Inside the administration, officials described the Minneapolis operation as a failure that had been designed to address Somali visa fraud and ended with two Americans dead in the street.
Corey Lewandowski holds a record that would have ended any conventional appointment process. Congressional testimony this week catalogued it: physical battery charges, sexual harassment allegations, and removal from previous positions for misconduct. He was brought into DHS as a special government employee, a classification intended to limit the number of days a person can work within the department. He was a constant presence regardless.
Under his influence, according to current and former DHS officials speaking to CNN, staff were fired frequently. Employees who were not trusted were required to take polygraph examinations. Trump reportedly rejected a formal request to make Lewandowski Noem’s chief of staff specifically because of concerns about a personal relationship between the two. That did not end his operational role.
DHS’s acting director of ICE, acting FEMA administrator, acting director of the Cybersecurity and Infrastructure Security Agency, and acting TSA administrator are all serving without Senate confirmation. The department’s leadership structure had been hollowed out and replaced with provisional figures, all of whom served at the pleasure of two people who held the institution as a personal vehicle.
Representative Jamie Raskin, at the House Judiciary hearing on Wednesday, described to Noem an incident in which Lewandowski, aboard a government aircraft while it was ascending, walked into the cockpit and demanded to know where Noem’s blanket was. A 2003 Coast Guard Academy graduate and distinguished commander was fired over that question.

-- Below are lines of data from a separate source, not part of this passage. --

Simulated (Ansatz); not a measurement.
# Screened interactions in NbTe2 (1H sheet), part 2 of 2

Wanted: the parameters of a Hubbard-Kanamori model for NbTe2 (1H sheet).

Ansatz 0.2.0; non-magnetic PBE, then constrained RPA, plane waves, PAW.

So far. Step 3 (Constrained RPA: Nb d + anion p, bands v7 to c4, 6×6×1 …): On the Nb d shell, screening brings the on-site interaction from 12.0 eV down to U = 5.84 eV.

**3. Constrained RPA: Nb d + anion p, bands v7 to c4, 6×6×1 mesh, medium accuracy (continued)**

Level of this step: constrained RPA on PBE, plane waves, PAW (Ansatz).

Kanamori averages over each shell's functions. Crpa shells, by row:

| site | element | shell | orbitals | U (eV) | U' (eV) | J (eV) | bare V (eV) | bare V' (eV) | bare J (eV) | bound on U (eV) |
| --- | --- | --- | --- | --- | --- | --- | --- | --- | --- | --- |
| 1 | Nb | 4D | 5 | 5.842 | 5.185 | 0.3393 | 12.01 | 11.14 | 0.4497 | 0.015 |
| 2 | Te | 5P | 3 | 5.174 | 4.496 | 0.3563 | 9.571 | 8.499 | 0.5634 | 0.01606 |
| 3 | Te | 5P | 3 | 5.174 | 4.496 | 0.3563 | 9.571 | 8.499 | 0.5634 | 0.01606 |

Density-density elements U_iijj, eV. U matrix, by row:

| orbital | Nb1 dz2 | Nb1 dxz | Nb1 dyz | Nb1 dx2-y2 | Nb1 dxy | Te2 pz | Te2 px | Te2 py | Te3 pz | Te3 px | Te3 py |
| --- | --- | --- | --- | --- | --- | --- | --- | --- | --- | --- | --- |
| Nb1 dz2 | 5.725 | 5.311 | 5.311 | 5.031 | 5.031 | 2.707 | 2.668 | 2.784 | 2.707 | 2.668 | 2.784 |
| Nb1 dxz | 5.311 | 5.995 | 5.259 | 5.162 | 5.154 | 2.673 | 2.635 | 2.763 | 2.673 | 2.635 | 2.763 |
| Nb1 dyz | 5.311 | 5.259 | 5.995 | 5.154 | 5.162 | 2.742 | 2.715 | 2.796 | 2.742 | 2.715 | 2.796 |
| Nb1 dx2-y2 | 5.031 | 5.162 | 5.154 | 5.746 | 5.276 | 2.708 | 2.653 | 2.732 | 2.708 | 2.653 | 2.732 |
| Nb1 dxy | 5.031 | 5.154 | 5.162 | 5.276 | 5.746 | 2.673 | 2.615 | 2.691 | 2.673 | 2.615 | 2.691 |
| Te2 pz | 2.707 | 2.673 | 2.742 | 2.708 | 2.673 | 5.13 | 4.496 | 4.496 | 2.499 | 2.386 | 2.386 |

When Representative Sydney Kamlager-Dove asked Noem directly, under oath, whether she had ever had sexual relations with Lewandowski, Noem called the question tabloid garbage. She did not answer it with a no.
Her husband, Bryon Noem, was seated behind her during both days of testimony. He left the chamber on Wednesday before the Lewandowski questions were raised.
In June 2025, Noem issued a directive requiring her personal written approval for any DHS contract, grant, or funding obligation exceeding $100,000. She described it as a financial oversight measure.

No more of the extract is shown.